Sunday, September 27, 2009

Perspectives

I'm linking to a few ideas/articles that piqued my interest over the weekend.

1. Nancy Gibbs in Time magazine on a hitherto unexplored angle on President Clinton:
One person who did not leave Chelsea alone was her father. In acclaimed historian Taylor Branch's new book The Clinton Tapes — woven from Branch's recorded conversations with the President from 1993 to 2001 — the portrait of the relationship between Bill Clinton, a man who never knew his own father, and his daughter reveals a side we rarely saw on the public stage. Bill Clinton, it turns out, raised a daughter and ran the free world, sometimes in that order.
2. There was an awesome segment on 60 Minutes this morning about former Secretary of State Madeline Albright's collection of lapel pins. Each pin has a backstory - personal, political, historical - and now they are on exhibition in New York City, and Ms. Albright has a new book coming out called Read My Pins. I can't find the video on CBS' website, but all I found was this link to a short CBS News clip.
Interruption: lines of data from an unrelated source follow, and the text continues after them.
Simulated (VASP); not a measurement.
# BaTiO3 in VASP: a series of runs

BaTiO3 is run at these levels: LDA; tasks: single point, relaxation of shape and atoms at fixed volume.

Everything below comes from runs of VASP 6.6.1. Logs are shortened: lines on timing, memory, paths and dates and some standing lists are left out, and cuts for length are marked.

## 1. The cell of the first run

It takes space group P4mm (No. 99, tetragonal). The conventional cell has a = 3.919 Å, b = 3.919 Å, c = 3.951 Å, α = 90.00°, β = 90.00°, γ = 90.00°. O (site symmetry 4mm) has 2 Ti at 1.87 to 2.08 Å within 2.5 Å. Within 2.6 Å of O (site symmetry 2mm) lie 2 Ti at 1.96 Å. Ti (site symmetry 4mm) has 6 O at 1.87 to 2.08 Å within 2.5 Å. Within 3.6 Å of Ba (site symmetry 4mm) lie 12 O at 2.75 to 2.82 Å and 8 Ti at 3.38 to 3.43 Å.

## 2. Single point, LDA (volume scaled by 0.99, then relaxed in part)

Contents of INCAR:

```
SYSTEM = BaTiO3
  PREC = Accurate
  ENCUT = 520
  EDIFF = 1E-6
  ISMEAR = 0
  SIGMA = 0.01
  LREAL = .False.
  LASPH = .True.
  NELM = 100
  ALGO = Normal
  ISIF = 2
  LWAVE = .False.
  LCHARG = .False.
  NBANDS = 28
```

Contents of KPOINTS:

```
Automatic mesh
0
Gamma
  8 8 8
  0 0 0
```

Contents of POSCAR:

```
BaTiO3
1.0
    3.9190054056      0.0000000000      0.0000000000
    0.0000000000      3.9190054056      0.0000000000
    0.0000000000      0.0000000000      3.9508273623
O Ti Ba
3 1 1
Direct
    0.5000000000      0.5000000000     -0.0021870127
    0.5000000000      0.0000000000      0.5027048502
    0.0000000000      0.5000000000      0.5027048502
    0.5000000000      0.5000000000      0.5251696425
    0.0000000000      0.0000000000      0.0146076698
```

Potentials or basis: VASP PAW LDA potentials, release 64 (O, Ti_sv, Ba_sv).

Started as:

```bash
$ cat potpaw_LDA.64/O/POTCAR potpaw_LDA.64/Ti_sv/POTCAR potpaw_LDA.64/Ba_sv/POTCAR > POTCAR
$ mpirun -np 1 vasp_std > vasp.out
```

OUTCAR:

3. Andrew O'Hehir writes in Salon, in an article titled "Confessions of a Home-Schooler," about him and his wife starting out on the home-schooling adventure with their two five-year-old twins:
Both Leslie [the children's' mother] and I went to public school and had the usual assortment of excellent, mediocre and bad teachers. We're not zealots with some animus against public education. We're glad it exists and relatively happy to pay taxes to sustain it. As I said earlier, though, we feel dubious about the ideology that seems dominant in public education these days, and especially about the idea that sending kids to school virtually all day for 10 months a year, beginning at age 3 or 4, is the healthiest mode of delivering it.

...

I think home schooling has brought Leslie and me closer together.... The four of us are a pretty tight unit -- it's not us against the world, but us in the world, trying to experience the days as they come.

We've planted seeds and watched them grow into sunflowers taller than Daddy; read books about Alexander Calder and Squanto and the warm-blooded, egg-laying Maiasaura; told stories about how our beloved bunny Picaro made his final voyage into the Egyptian Land of the Dead. We say goodbye to the setting sun (when we remember to) and greet each new day with tremendous enthusiasm, often much closer to dawn than the adults would prefer. I'm not saying that other families don't do that stuff too. I guess I'm saying what I said already: It works for us.
4. Ra on the myths surrounding alternative education in India:

I thought I’d tackle some of the common points (some of them myths) that arise when there is a discussion about alternative schools first:
Alternative Schools Are all very Expensive:
I think people often think that alternative schools are the same as “international” schools and automatically assume that they will be expensive. There are some very expensive international schools in India, that do follow alternative models, at least in so far as they are “alternative” to the more conventional schools. But there are alternative schools that have been around for ages, such as the K schools and Mirambika that charge around the same as lots of other schools. Some of the alternative schools are boarding schools and thus charge more, but are not necessarily the most expensive boarding schools around. Some alternative schools offer scholarships and take children when the parents are unable to meet the full fees.
What caught your fancy this weekend?

5 comments:

Kavi said...

Every single one of them indeed is of reasonable intrigue and interest !

Clinton, Madeline Albright, Alternate education...!

Sometimes you walk on a road and suddenly there are new signboards that emerge that you view with breathtaking awe !

This is one such moment !

Nino's Mum said...

Fantastic links: especially the Time story and Ra - good, thought-provoking reads.
Hope you're well Suj, hugs.

Midlife Roadtripper said...

I read your #2 as well. I saw a bluebird broach that she wears, I believe to funerals. Beautiful.

#3 sounds most interesting as I truly considered home schooling my kids in elementary.

My mind is jumbled this morning. Can't think of what all I read this weekend. Hmmmmm. Maybe its the Pride and Prejudice and Zombies book that is twisting my mind.

Choxbox said...

great stuff suj.

hmm. i read some stuff but what remember is this article about shekar dattatri and his wildlife films, and one about dalrymple's latest book about spirituality in today's india.

Anonymous said...

Very interesting post! MAny fascinating stories in the news. #3 has my interest, as I believe childhood is too fleeting and parents have a right to educate their own children. I liked the author's bent on this subject.